House prices saw increases of 18 per cent in Melbourne and 21.7 per cent in regional Victoria in the year to August 2021.

Ms Casson said the recently introduced restrictions on borrowing brought in by the Australian Prudential Regulation Authority (APRA) are likely to dampen the trend of higher value loans over coming months, as borrowers will now require an interest rate buffer on home loan applications of 3 percentage points (+0.5 per cent).

“This will directly affect affordability because, for some Victorians, this will mean having to purchase a cheaper property or no longer being able to buy a property at all,” she said.

The construction and property industry contributes 59 per cent of the state’s taxation revenue through direct building and property taxes.

Master Builders Australia recently submitted a report to the Inquiry into Housing Affordability and Supply. It highlighted pressures on regulatory changes through the National Construction Code (NCC) and taxes on property such as stamp duty, placing upward price pressures on new and existing homes.

In addition to this, the State Government has also recently introduced legislation for a new Windfall Gains Tax. The Windfall Gains Tax will incur a 50 per cent tax on rezoned land, hitting Victorian families, jobs, and investors at a time where the issue of housing affordability is a pressing concern.

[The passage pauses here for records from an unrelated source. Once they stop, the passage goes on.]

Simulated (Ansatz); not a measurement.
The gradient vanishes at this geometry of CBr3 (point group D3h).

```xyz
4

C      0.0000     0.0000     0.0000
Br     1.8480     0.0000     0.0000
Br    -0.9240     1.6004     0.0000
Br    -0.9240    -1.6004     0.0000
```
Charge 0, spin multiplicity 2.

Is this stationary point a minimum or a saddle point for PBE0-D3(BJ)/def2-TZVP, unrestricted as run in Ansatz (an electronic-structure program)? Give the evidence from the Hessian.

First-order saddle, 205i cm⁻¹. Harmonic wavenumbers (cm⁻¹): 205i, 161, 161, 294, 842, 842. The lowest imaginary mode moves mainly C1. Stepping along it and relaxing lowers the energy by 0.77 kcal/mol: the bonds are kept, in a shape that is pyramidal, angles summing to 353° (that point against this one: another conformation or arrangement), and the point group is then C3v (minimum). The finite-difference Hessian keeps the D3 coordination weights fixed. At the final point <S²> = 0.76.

Existing taxes and contributions for Gross State Product, plus the new Windfall Gains Tax, will only further push housing beyond the reach for the average Victorian. 



The average size of owner-occupier loans for building new homes in the three months to September 2021 was $482,883 in Victoria compared to $478,983 in Queensland, $578,018 in New South Wales, and $618,900 in the ACT.

For housing investors, the average size of loans for the construction of new homes in the three months to September 2021 was $494,678 in Victoria, second only to New South Wales at $606,284.

Worryingly, all states recorded a decrease in the annual change in the number of owner-occupier loans to purchase residential land in the three months to September 2021 compared with a year ago.

Victoria was down 44 per cent, just behind Western Australia (-46 per cent) and Tasmania (-50 per cent).

One area Victoria scored highly in was the annual change in the number of owner-occupier loans for alterations, additions and repairs in the three months to September 2021 compared to a year ago, up 106 per cent.

The average size of the loan for this activity was $210,742 in Victoria.

In comparison, the annual change in the number of housing investor loans for alterations, additions and repairs in the three months to September 2021 compared to a year ago was up 92 per cent in Victoria at $208,095.